Criminological Question Annotation:
“Does Marriage Reduce Crime”
Title: Does marriage reduce crime? A counterfactual approach to within-individual causal effects
Journal: Criminology Issue 44 Dated: 2006 Pages:465-508.
Author(s): Robert J. Sampson, John H. Laub & Christopher Wimer
Sampson, Laub, and Wimer expand upon already developed research and data compilation of 500 boys who were deemed delinquents and placed in reformatories in the state of Massachusetts. A plethora of information had already been gathered on these subjects, in terms of self-report, psychiatric evaluations, and other measurement tools by Sheldon and Eleanor Glueck. These subjects had been longitudinally followed by the Gluecks from ages 17-32 in a study that began in the 1950’s. Using this data already at hand and searching through databases containing recorded statistics, such as FBI records, death certificates, voting records, etc… the surviving, locatable, and cooperative remainder of the sample were re-assessed to determine the effect of marriage in crime reduction. This yielded a new assessment of this group from both ages 17-32 from the Gluecks work and a much more intensive study using a life-history calendar to enter data that allowed for time varying covariates from ages 17-70. This data was processed using a method called inverse probability of treatment weighting or IPTW.

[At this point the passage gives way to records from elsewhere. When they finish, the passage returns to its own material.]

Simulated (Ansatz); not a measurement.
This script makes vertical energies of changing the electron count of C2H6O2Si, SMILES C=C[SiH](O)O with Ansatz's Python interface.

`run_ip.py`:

Of the 500, 52 of the original cohorts were reassessed as a valuable subset of the group. Following protocol and in-depth location tools, the researchers determined that there were an eligible pool of 230 men, and out of those 181 were located to yield a location rate of 79%. However, the pool was whittled down to 141 and then to 52 due to constraints on funds. This still yielded much valuable information as to the trajectory of life changing events in these men, most importantly, marriage, divorce, and incarceration. Birth of children were also closely coded in the life-history calendar, as well as unemployment and military background. Much of this information was used to determine marriage attractiveness based on these variables and the assessments previous done on the subject’s personality. Secondary data analysis was done on already existing literature on marriage factors to determine which of these men were suited to marriage, as the research would not be reliable if non-robust marriages were considered with the same weight as marriages that may not possess stability. Finally, other issues were introduced to determine whether some marriages should even be considered marriages, if the other spouse was predisposed to crime and, therefore, detrimental to a robust marriage and lacking in the theory that social control was the helpful ingredient in these marriages. Cohabitation was looked upon, as well, to give perspective to the research question.
The steps taken to ensure the findings are extensive, there are 5 tables included and many citations that supplement this study with previous studies are found throughout the report. Studies that are contrasted to this study are cited, as well, to show the effectiveness of the IPTW analysis and the variables that have been overlooked previously in research. The bibliography takes up slightly over 8 pages of the 45 page study and there is much to be taken from this paper and much to be gathered for further research, using both this instrument and the research and reporting given in the bibliography.